Private Credit Trends report summary
Our latest report uncovers the strategies, structures, and geographies leading the charge in private credit. In H1 2025 alone, the asset class saw $124 billion in fundraising. Putting it on pace to beat 2024’s full-year total. Direct lending still dominates, but over 50% of new fund launches now focus on opportunistic credit and specialty finance as investors seek diversification amid interest rate pressure and tariff-related volatility.
Key trends include:
- A structural shift in the UK and Southern Europe, embedding private credit at the core of institutional portfolios.
- The rise of evergreen funds (now over $500 billion in AuM) and perpetual-life business development companies (BDCs), targeting private wealth.
- A surge in specialty finance and significant risk transfer (SRT) strategies, offering uncorrelated returns and capital-efficient vehicles.

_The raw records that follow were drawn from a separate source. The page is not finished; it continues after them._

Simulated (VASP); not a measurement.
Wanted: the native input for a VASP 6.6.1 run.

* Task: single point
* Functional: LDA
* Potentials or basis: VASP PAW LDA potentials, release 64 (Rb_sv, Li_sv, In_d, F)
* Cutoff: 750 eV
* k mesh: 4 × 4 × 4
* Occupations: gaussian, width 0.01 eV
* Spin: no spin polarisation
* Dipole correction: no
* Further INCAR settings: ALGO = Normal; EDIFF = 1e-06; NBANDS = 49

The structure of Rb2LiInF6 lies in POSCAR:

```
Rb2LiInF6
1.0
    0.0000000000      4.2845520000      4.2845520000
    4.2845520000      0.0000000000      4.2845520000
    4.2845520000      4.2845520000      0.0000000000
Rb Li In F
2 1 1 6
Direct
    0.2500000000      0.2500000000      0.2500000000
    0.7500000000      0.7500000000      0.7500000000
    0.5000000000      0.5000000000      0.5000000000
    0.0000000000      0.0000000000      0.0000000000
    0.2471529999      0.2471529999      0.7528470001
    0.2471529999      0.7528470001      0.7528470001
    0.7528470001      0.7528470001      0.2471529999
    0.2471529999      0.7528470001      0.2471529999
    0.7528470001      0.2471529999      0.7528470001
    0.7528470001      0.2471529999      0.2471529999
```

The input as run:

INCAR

This report leverages our proprietary data and insights to provide fund managers, investors, and advisors with a detailed, forward-looking view of the private credit landscape.
Introduction
Investors – both in the US and internationally – are looking to introduce and increase allocations to private credit. We see a structural shift in the UK and Southern Europe where investors are embedding private credit as a core part of their portfolio. There has been a notable geographic shift towards European and multi-region funds, as investors look to rebalance and mitigate exposure to US tariffs.
Private credit has a firm place in private wealth searches, although allocators are becoming more selective around strategies, underlying securities, and vehicles.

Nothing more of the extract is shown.